Remembering the Poor
I think one reason that God has His poor in the world is to teach us HOW GRATEFUL WE SHOULD BE FOR ALL THE COMFORTS HE BESTOWS ON MANY OF US. One of the sweetest meals I think I have ever eaten was after beholding a spectacle of penury which had made me weep. When we see others wanting daily bread, does not our loaf at once taste very sweet? It may have been very dry; but we saw someone begging for bread in the streets, and we thanked God for what we had that day, when we knew that others wanted. When we take our walks abroad and see the poor, he must be but a very poor Christian who does not lift up his eyes to heaven and thank his God thus—“Not more than others I deserve,
Those who deny divine sovereignty, deny it in the face of all testimony certainly in the teeth of Scripture, for it is there positively affirmed, and God, in order that there may be something besides Scripture, has made his providence bear out the written word, and has caused many of his children to be the despised among the people. “I take whom I please,” save God. “Ye would have me choose kings and queens first; I choose their humble servants in their kitchens before I choose their masters and mistresses in their banqueting halls. Ye would have me take the counsellor and the wise man; I take the fool first, that I may teach you to despise the wisdom of man. I take the poor before the rich, that I may humble all your pride, and teach you there is nothing in man that makes me choose Him, but that it is the sovereign will of God alone which creates men heirs of grace.”
I bless God that there are poor saints, for they teach me this lesson, that God will do as He pleases with His own. They show me manifestly, that however much men may deny the sovereignty of God, they cannot rob Him of it, that He will still exert it to the very last, long as this earth shall stand, and mayhap find ways of exerting it, even in future ages. Certainly the existence of a poor people in the world is proof positive in the mind of the saint, and a plain and bold affirmation to the most obtuse intellect of the sinner, that there is a sovereignty of God in the choice of men.

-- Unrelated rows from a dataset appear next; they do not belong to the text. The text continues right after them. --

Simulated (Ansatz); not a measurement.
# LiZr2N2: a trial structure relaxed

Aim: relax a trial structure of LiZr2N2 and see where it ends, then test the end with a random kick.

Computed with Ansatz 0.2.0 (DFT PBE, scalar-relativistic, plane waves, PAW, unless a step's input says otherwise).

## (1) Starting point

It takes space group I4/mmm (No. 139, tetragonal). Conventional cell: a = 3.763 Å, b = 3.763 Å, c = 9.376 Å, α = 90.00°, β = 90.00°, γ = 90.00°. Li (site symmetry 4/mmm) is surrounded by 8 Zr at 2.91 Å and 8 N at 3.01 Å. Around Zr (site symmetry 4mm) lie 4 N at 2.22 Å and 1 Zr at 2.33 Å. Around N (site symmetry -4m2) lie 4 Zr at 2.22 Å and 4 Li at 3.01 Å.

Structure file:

I shall now endeavor to speak of THE DUTY here alluded to: “THEY WOULD THAT WE SHOULD REMEMBER THE POOR.” “Remember the poor;” that word “remember” is a very comprehensive word.
We ought to remember the poor in our PRAYERS. I need not remind you to offer supplication for the rich, but remember the poor; remember them and pray that God would comfort and cheer them in all the trials of their penury, that He would supply their wants out of the riches of His fullness. Let the angel touch you on the arm, when you have nearly finished your prayer, and say, “Remember the poor; remember the poor of the flock.” Let your prayers always go up to heaven for them.
Remember the poor, too, in your CONVERSATION. It is remarkable that all of us remember the rich. We always remember the rich. You see a man respectable in church; you always know him, don’t you? You are on the exchange, or walking down the street; you never find any difficulty in recognising him. Somehow or other, your memory is very treacherous in remembering the poor, but very strong in remembering a rich man. Let me remind you to “Remember the poor.” It is singular enough that there, is no command to remember the rich; I suppose because there is no necessity for it, for we usually remember them. But there is a COMMAND for us to remember the poor.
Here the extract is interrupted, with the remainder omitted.